WASasquatch / PPF_Noise_ComfyUI

Perlin Power Fractal Noisey Latents for ComfyUI
MIT License
23 stars 2 forks source link

The exponent isn't used by default...? #3

Open tommyettinger opened 1 year ago

tommyettinger commented 1 year ago

Am I reading this right? The amplitude starts at 1.0, and is repeatedly multiplied by persistence. The default persistence is 1.0, which means amplitude stays at 1.0 through all those multiplications. When noise is generated per-channel with

                    noise_value_r = noise(nx + X, ny + Y, nz + Z, p) * amplitude ** exponent

The operator precedence in Python raises amplitude to the power of exponent first, and only then is that result multiplied by the noise() call. Because by default, amplitude stays at 1.0, and 1.0 to any non-NaN power is 1.0, the exponent is simply ignored unless persistence has been set to something other than 1.0 .

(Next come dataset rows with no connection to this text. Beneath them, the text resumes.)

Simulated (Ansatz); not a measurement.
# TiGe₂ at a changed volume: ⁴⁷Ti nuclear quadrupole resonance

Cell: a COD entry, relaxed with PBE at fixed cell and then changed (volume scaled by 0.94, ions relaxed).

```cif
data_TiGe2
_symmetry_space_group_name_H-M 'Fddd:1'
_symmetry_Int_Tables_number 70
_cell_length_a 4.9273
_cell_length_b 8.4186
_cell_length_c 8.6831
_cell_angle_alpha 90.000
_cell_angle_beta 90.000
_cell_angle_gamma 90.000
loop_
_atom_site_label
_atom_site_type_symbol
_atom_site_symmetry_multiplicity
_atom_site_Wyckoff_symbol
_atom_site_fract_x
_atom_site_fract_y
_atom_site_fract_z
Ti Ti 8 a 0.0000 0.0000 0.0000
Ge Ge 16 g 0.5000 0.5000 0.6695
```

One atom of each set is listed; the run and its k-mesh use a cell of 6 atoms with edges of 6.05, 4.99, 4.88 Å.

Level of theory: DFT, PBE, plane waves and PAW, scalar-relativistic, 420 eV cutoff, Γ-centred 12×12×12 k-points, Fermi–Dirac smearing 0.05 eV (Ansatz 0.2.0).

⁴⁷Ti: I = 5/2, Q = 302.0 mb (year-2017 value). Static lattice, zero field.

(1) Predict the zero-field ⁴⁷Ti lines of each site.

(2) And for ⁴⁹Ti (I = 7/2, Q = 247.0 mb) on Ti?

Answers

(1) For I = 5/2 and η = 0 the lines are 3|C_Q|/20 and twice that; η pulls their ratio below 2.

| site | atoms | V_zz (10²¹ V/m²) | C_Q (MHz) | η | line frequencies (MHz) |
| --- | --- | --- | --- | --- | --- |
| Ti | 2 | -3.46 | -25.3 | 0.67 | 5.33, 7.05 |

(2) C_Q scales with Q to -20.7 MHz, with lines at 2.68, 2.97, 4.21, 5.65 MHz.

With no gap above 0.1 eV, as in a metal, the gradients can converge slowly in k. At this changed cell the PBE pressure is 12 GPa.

I am guessing this is not the intended behavior. Without exponentiation involved, I would think this isn't actually different from Perlin noise with Fractal Brownian Motion (the most common way I've seen Perlin noise), and I'd suggest changing the default persistence so this does something more-or-less novel by default.

I'd also strongly suggest clarifying the range calls to noise() can take, since there's no single standard across noise implementations, and exponentiation would be very different if it can apply to negative and positive numbers, rather than just positive ones. It looks like your noise() can return values between -1 and 1, which is I believe as Ken Perlin originally wrote it, but that seems a little curious to use for RGBA channels. In the context of this generator, does it make sense to have a negative value for red, green, or blue? Should it clamp values, should the noise be scaled and shifted to the 0-1 range, or should the noise be left alone? Typically, with 8 octaves of Perlin noise, the results are much more frequent near the center of the range (for noise between -1 and 1, that would be around 0) than they are at the most extreme values. Clamping such values would produce 0 or a low value most often by far, which could be optimal in this case because high outliers would be rare. Scaling and shifting the noise to the 0 to 1 range would put most results near 0.5 . Perlin and more recently Schlick have published good "bias" and "gain" functions that can be used to emphasize or de-emphasize extreme values. Barron published a convenient micro-paper, https://arxiv.org/abs/2010.09714 , for a way to control the emphasis even more using two parameters; this applies to values in the 0 to 1 range and produces results in that range as well. If you use any of these parameterized emphasis controls, you can expose the parameters to users as well! That is something I feel isn't present enough when noise is provided by libraries, and is very powerful when someone needs really tight control.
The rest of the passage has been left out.